There's not necessarily anything funny-ha-ha about this. The Fourth Republic did fall, and not long after the deadlock of 1953. It's the only modern democratic state to do so in the post-WWII international order, and evidence that it can happen. On the other hand, in retrospect it seems like it mostly came about because of obdurate resistance to social democracy, and, anyway, the Fifth Republic might not be perfect, but it is better than the Fourth, and one has to wonder if some of the other modern democratic states of the post-WWII international order could do with a one-and-done revolution and a new constitution. Maybe if they're having difficulty selecting a head of government, that's a sign? Of course, it's hard to think of a perfect modern parallel, given that we're well past the days of colonialism.
Dien Bien Phu also has a more unusual hook on my imagination, because I cannot escape memories of Tactics of Mistake, an entry in Gordon Dickson's Childe cycle. Tactics is a late novel, but strikes me as marinated in the contemporary reaction to Dien Bien Phu, which might be because it is a fix-up, like Soldier, Ask Not, but of unpublished stories from Dickson's first decade as a professional science fiction writer. Or he just read Bernard Falls. If the first theory is true, though, we can thank Nguyen Van Giap for the boomlet in military/mercenary/war-world science fiction that continues to this day.
The reader will probably be tired of my half-assed explanations of the carcinotron, but there have been a series of heavily publicised bombing exercises so far in the spring of 1953, and we are closing in on the decision, trivial at the time but gradually snowballing, to cancel the Valiant B2 (while in the United States the B-47 programme was sharply curtailed), the so-called "pathfinder" variant, leading to the cancellation of the "V1000" military transport variant, the VC7 derived from it, and in general the failure to field a British turbofan airliner prior to the VC10, which is more-or-less the "blowing the lead" that everyone was warning everyone else might happen in 1953.

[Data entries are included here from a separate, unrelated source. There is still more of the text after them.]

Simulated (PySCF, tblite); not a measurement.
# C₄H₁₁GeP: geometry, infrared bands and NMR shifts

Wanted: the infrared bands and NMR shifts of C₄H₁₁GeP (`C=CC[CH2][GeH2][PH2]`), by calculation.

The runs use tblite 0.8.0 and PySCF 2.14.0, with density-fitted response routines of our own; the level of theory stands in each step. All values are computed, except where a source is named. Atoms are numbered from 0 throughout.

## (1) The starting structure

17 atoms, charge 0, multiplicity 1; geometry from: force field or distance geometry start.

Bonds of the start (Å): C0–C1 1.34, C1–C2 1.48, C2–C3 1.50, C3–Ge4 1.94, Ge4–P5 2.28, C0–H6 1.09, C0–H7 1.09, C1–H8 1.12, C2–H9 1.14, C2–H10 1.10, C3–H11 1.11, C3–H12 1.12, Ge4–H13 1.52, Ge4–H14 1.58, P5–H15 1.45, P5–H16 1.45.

By wallycacsabre - sv3, CC BY 2.0, https://commons. wikimedia.org/w/index.php?curid=59596203 |
So what happened? In the spring of 1953, bombing raids were still being led by "Pathfinders," and 199 Squadron, at least, was flying Canberras modified for ECM operations with the other "pathfinder" Canberras. At some point in the mi-1950s, offensive carcinotrons went into the electronic warfare suite of the V-bombers. It seems like reasonable speculation that bomber penetration tactics were significantly modified by the introduction of the carcinotron*, that this happened in about 1953 (the first manufactured carcinotron tubes show up as antiquities on Internet sites devoted to such things with a 1952 date) , and that the carcinotron was defeated by monopulse radar, which might have first flown on the English Electric Lightning in the form of the AI23 (AIRPASS) in prototype form in 1958. The picture I am getting here is a window in the mid -Fifties from roughly 1953 to 1958 or so when strategic bombers gained a substantial advantage over radar defences. Given all the fuss made about decision processes amongst the historians of nculear deterrence, and their often formidable technical expertise, you might wish that someone would take this in hand and confirm or discount such speculation.
Oh, well, you're not here to have me repeat myself and I'm not going to do it, because, bereft of other obvious routes into the kind of general aviation history that might bear some rough fruit, I finally read the Wikipedia article on the De Havilland Sea Vixen, an aircraft that I'd been ignoring out of a general sense of disappointment that attaches to the Fleet Air Arm aircraft of the Fifties.And it turns out to be a bit gonzo!
This was the view east down Copper Street from the slight height of land that marks central downtown Greenwood, BC in 1906. The mountain slopes up to the right, but Copper Street takes a hard left turn just behind the photographer and descends to the terrace above the creek on which the road down to the Kettle River at Midway follows.
Cross the street and move forward 117 years, and the view changes in two ways:
First, some of the older buildings are gone. Second, Copper Street has turned into Highway 3, because a major interprovincial highway has been run right through the downtown. You would probably see a crosswalk here somewhere if it weren't so easy to jaywalk across the highway. When I made the first of my annual bike trips through Greenwood to Gand Forks in 2017, I watched a family of deer do the same, but the city has picked up a bit in the interim. Oh, yeah, right, "city," because Greenwood's "biggest hockey stick in the world" claim to fame is that it is Canada's smallest city.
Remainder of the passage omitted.